Intro and background on OCP and DFT

Intro and background on OCP and DFT#

Abstract#

The most recent, state of the art machine learned potentials in atomistic simulations are based on graph models that are trained on large (1M+) datasets. These models can be downloaded and used in a wide array of applications ranging from catalysis to materials properties. These pre-trained models can be used on their own, to accelerate DFT calculation, and they can also be used as a starting point to fine-tune new models for specific tasks. In this workshop we will focus on large, graph-based, pre-trained machine learned models from the Open Catalyst Project (OCP) to showcase how they can be used for these purposes. OCP provides several pre-trained models for a variety of tasks related to atomistic simulations. We will explain what these models are, how they differ, and details of the datasets they are trained from. We will introduce an Atomic Simulation Environment (ase) calculator that leverages an OCP pre-trained model for typical simulation tasks including adsorbate geometry relaxation, adsorption energy calculations, and reaction energies. We will show how pre-trained models can be fine-tuned on new data sets for new tasks. We will also discuss current limitations of the models and opportunities for future research. Participants will need a laptop with internet capability.

Walkthrough video#

Introduction#

Density functional theory (DFT) has been a mainstay in molecular simulation, but its high computational cost limits the number and size of simulations that are practical. Over the past two decades machine learning has increasingly been used to build surrogate models to supplement DFT. We call these models machine learned potentials (MLP) In the early days, neural networks were trained using the cartesian coordinates of atomistic systems as features with some success. These features lack important physical properties, notably they lack invariance to rotations, translations and permutations, and they are extensive features, which limit them to the specific system being investigated. About 15 years ago, a new set of features called symmetry functions were developed that were intensive, and which had these invariances. These functions enabled substantial progress in MLP, but they had a few important limitations. First, the size of the feature vector scaled quadratically with the number of elements, practically limiting the MLP to 4-5 elements. Second, composition was usually implicit in the functions, which limited the transferrability of the MLP to new systems. Finally, these functions were “hand-crafted”, with limited or no adaptability to the systems being explored, thus one needed to use judgement and experience to select them. While progess has been made in mitigating these limitations, a new approach has overtaken these methods.
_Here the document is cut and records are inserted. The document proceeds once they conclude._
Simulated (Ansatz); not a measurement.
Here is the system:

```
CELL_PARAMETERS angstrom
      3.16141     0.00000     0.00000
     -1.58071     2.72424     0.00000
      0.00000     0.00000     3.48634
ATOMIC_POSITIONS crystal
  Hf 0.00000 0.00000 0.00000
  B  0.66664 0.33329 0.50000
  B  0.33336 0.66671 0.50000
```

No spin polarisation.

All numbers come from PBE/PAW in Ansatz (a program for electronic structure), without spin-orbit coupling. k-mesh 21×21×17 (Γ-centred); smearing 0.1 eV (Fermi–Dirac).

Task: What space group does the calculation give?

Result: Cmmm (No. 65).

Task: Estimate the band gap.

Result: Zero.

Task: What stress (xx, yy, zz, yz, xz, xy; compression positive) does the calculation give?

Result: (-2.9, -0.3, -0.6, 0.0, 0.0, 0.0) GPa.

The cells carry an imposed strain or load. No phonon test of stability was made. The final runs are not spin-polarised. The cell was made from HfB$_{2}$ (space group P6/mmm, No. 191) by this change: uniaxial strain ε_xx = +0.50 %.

Today, the state of the art in machine learned potentials uses graph convolutions to generate the feature vectors. In this approach, atomistic systems are represented as graphs where each node is an atom, and the edges connect the nodes (atoms) and roughly represent interactions or bonds between atoms. Then, there are machine learnable convolution functions that operate on the graph to generate feature vectors. These operators can work on pairs, triplets and quadruplets of nodes to compute “messages” that are passed to the central node (atom) and accumulated into the feature vector. This feature generate method can be constructed with all the desired invariances, the functions are machine learnable, and adapt to the systems being studied, and it scales well to high numbers of elements (the current models handle 50+ elements). These kind of MLPs began appearing regularly in the literature around 2016.

Today an MLP consists of three things:

A model that takes an atomistic system, generates features and relates those features to some output.
A dataset that provides the atomistic systems and the desired output labels. This label could be energy, forces, or other atomistic properties.
A checkpoint that stores the trained model for use in predictions.

The FAIRChem (Formerly Open Catalyst Project [OCP]) is an umbrella for these machine learned potential models, data sets, and checkpoints from training.

Models#

FAIRChem provides several models. Each model represents a different approach to featurization, and a different machine learning architecture. The models can be used for different tasks, and you will find different checkpoints associated with different datasets and tasks.

Datasets / Tasks#

FAIRChem provides several different datasets like OC20 that correspond to different tasks that range from predicting energy and forces from structures to Bader charges, relaxation energies, and others.

Checkpoints#

To use a pre-trained model you need to have fairchem-core installed. Then you need to choose a checkpoint and config file which will be loaded to configure FAIRChem for the predictions you want to make. There are two approaches to running FAIRChem, via scripts in a shell, or using an ASE compatible calculator.

We will focus on the ASE compatible calculator here. To facilitate using the checkpoints, there is a set of utilities for this tutorial. You can list the checkpoints that are readily available here:

from fairchem.core.models.model_registry import available_pretrained_models
print(available_pretrained_models)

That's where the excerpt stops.